Sunday 3 June 2012

Mexican Tasting Bars


Experimenting with ways of presenting origin chocolate for tasting. These are 5g bars. 

Pleased with the shine created by the mould and the effect of the transfer.

Fancy one with a nice single origin coffee? 

Now you're talking :)



I'm happy with this mould - the mirror shine is excellent.
Planning to order four more to increase the batch.
The transfer is good but its sugar base is discernible to a sensitive palate. Nevertheless useful as a way to tell chocolates apart from one another.

The Mistakes...

Despite all the advice I have benefited from, my first attempt at these tasting bars involved me believing that I somehow have a super ability to temper less than half a kilo of chocolate. Well... let me share the outcome of my delusional moment: if you're piping chocolate that's one thing. But if you're trying to fill moulds, however shallow they are, FORGET IT!!!

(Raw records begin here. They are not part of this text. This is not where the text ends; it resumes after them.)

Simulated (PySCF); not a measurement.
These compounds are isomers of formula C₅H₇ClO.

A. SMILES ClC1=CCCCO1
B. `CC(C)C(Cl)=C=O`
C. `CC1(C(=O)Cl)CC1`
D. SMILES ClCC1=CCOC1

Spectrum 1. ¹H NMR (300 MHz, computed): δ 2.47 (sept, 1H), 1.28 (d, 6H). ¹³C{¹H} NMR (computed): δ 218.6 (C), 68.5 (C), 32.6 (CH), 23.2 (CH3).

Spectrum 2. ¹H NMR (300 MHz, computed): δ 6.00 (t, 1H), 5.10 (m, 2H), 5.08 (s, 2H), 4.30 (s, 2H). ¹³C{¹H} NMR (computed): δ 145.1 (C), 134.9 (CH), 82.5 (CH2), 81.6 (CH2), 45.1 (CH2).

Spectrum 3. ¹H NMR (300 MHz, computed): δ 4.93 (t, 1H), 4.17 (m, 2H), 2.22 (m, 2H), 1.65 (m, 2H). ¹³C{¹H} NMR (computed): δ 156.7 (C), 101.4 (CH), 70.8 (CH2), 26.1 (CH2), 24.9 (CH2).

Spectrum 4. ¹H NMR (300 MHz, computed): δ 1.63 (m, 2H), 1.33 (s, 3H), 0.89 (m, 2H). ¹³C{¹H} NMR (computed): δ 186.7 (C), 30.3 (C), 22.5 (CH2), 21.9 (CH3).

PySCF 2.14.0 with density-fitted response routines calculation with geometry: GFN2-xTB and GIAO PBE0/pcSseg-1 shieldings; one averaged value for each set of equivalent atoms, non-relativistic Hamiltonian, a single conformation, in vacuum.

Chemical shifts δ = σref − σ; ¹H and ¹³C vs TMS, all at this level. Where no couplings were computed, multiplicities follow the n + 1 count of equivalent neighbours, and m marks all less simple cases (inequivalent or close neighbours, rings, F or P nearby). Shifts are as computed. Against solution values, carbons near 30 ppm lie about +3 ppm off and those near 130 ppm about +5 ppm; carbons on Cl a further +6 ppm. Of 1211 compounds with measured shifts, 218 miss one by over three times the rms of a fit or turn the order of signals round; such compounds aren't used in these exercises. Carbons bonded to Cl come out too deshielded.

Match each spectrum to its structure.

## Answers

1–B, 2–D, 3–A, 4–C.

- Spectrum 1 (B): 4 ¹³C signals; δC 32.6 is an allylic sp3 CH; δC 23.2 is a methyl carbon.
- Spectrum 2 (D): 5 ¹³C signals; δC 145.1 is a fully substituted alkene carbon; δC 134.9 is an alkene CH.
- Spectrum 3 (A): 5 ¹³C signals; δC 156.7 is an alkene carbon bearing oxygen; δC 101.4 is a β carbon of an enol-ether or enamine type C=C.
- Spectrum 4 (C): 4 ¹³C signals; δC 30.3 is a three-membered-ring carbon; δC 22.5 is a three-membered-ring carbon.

1. Attempting to temper too small an amount of chocolate.
Needless to say, it wouldn't set!
3. The chocolate was too cool and too thick, setting on contact. This made it impossible to 'run off' the chocolate and make a nice finish.
2. Adding some more callets to try to recover by seeding
the chocolate
4. The outcome... lots of bubbles and missing corners, uneven finish and a transfer that has not 'transferred'.

The good thing with chocolate is... you can melt it back down and start all over again - in this case adding a further 350g. So no waste other than precious time and energy spent feeling annoyed at ones own stupid nuances. 



Second time around, the transfer sheet works beautifully, leaving little to clean off the mould afterwards.








The photographs, as ever, make the work so beautiful thanks to my talented 13-year old daughter.